Your Table Keeps Playing. We Take Notes.
Running a tabletop session is already a full-time job. Scribbling notes, looking up rules mid-fight, remembering which NPC owes whom money, that shouldn't also be on your plate. So we built a Discord bot that sits in your voice channel, listens to the whole session, and hands you back a searchable transcript, live suggestions while you play, and a structured recap when you stop.
Why we built this
Every GM we've talked to describes the same moment at the table. A player asks "wait, didn't the innkeeper say his brother moved to Neverwinter?" and you're suddenly scrolling through last week's notes, or bluffing, or both. Rules questions are worse. Nobody wants to alt-tab out of the fiction for two minutes to find the grappling rules while four people wait.

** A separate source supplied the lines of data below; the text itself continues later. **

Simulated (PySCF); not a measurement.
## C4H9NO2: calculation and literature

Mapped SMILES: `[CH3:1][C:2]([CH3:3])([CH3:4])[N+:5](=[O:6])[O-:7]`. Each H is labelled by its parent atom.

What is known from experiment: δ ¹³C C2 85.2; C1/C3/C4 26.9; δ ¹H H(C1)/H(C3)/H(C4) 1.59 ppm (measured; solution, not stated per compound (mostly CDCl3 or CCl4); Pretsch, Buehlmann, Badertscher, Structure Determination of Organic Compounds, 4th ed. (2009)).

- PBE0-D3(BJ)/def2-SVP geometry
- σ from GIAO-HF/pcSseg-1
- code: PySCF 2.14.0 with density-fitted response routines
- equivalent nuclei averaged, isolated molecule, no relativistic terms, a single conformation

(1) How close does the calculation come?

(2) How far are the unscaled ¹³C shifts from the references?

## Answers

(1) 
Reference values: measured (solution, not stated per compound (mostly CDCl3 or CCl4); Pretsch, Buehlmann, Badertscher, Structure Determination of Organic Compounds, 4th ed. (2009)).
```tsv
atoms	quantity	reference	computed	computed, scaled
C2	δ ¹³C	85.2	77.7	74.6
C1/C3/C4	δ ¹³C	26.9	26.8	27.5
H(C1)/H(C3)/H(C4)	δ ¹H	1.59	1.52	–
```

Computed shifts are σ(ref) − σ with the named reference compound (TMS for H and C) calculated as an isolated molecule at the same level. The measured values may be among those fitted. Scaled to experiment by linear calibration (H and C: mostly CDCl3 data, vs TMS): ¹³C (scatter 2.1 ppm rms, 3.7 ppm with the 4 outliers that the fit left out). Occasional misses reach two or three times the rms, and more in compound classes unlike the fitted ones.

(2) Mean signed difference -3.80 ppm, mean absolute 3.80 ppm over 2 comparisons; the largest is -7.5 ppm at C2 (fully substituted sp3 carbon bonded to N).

We already had document search and an AI agent that knows your campaign. But the agent is only useful if you remember to ask it. During an actual session, the GM is too busy being the world to notice they could look something up. What was missing was something that listens on its own and quietly points at the right answer before you finish the question.
The stack, end to end
There are three moving pieces: a transcriber, a suggestions engine, and a note generator. They share the same audio stream but run on different cadences and different models.
Real-time transcription with Mistral Voxtral
The backend exposes a WebSocket endpoint that accepts raw PCM audio (16-bit signed, mono,
16 kHz). Every chunk is forwarded to Voxtral, Mistral's streaming
speech-to-text model (voxtral-mini-transcribe-realtime-2602). Voxtral streams
back four kinds of events: partial word-level deltas, confirmed sentence-level segments
with timestamps, a detected-language signal, and a final done event. Partial deltas arrive
in well under a second, which is the whole point. The AI needs something to react to while
the table is still talking.
The session manager persists segments to the database every two minutes during a live
session, so a three-hour game doesn't depend on the WebSocket surviving for three hours.
When the session ends we also run a pass with the higher-quality batch model
(voxtral-mini-transcribe-2507) on the full audio, chunked into ten-minute
pieces with fifteen-second overlaps and transcribed five chunks at a time. The real-time
transcript is for reactivity; the batch transcript is the one that becomes canon.
Live suggestions with ministral-3b
Every eight seconds, the recent transcript window (about a minute) plus a rolling summary of the session so far is fed to ministral-3b, a small and very fast Mistral model. It returns zero to three JSON suggestions. Each suggestion is tagged as a question, an entity, or a rule, and shows up in the GM's browser as a clickable card.
- Questions are things the AI thinks the table is about to need answered, like "What's the AC of a bulette?" or "Does the innkeeper know about the heist?"
- Entities are NPCs, locations, or items the agent picked out of the conversation that might be worth pulling up from your campaign documents.
- Rules are rule lookups triggered by phrases like "can I grapple him?" or "what's the save DC?"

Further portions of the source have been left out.